Portable weather stations to fill data gaps

You could call it a weather station in a suitcase, and it may help fill a major data gap that’s plagued forecasters and climatologists for years.

Using off-the-shelf electronics and some plastic parts made on a 3D printer, researchers at the National Weather Service’s International Activities Office in Silver Spring, Maryland, have come up with a way to put weather stations in pretty much any place in the world.

“We aren’t claiming they are going to rival commercial versions for accuracy, but they will be in the ballpark, and it will be a huge step forward for data collection,” Martin Steinson, the project manager for the University Corporation for Atmospheric Research, said this week.

The station can be assembled for about $200 from a Raspberry Pi (a credit-card sized computer for hobbyists), sensors, wires and plastic parts built on a 3D printer. The goal was to have the entire station created out of easily available parts so that maintenance and construction costs would be low. A commercial station can cost $10 000.

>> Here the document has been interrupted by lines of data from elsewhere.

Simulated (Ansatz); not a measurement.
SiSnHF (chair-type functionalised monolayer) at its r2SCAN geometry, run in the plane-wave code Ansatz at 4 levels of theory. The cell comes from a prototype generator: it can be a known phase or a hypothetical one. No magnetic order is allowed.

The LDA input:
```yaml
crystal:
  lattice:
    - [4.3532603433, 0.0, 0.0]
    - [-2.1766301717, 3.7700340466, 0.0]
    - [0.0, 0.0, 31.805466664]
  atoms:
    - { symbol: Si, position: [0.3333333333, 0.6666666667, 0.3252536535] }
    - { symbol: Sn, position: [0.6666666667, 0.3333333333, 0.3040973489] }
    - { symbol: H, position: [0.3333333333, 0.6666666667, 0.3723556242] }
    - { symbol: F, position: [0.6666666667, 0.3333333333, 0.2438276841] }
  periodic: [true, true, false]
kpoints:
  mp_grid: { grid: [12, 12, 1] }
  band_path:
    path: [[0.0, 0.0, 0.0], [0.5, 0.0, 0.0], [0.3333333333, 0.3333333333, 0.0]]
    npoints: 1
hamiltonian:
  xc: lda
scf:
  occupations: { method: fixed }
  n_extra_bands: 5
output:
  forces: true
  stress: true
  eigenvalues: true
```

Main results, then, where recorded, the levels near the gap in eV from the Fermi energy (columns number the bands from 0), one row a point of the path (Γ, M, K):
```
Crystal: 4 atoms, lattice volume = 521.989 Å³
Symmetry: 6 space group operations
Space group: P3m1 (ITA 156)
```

The small kits may solve a big problem that has plagued weather forecasters and climate modellers – a lack of reliable data from a large part of the developing world.

The first place researchers want to have these stations installed is Africa.

“Africa is a huge data desert largely because the cost of commercial quality weather stations is so high and the maintenance requirements are beyond the budgets of the weather services out there,” said Steinson.

Reliable data
This means that for a forecaster on the ground in Africa, predicting the weather isn’t easy. Using the kits, forecasters will have reliable temperature, humidity, air pressure, wind speed and precipitation data from wherever the stations are built. The data can then be transmitted back to a central office or collected from data cards.

Steinson said his colleague, Kelly Sponberg, came up with the idea a few years ago and it was funded by the United States Agency for International Development. The plan is to start installing them in Zambia in August or September.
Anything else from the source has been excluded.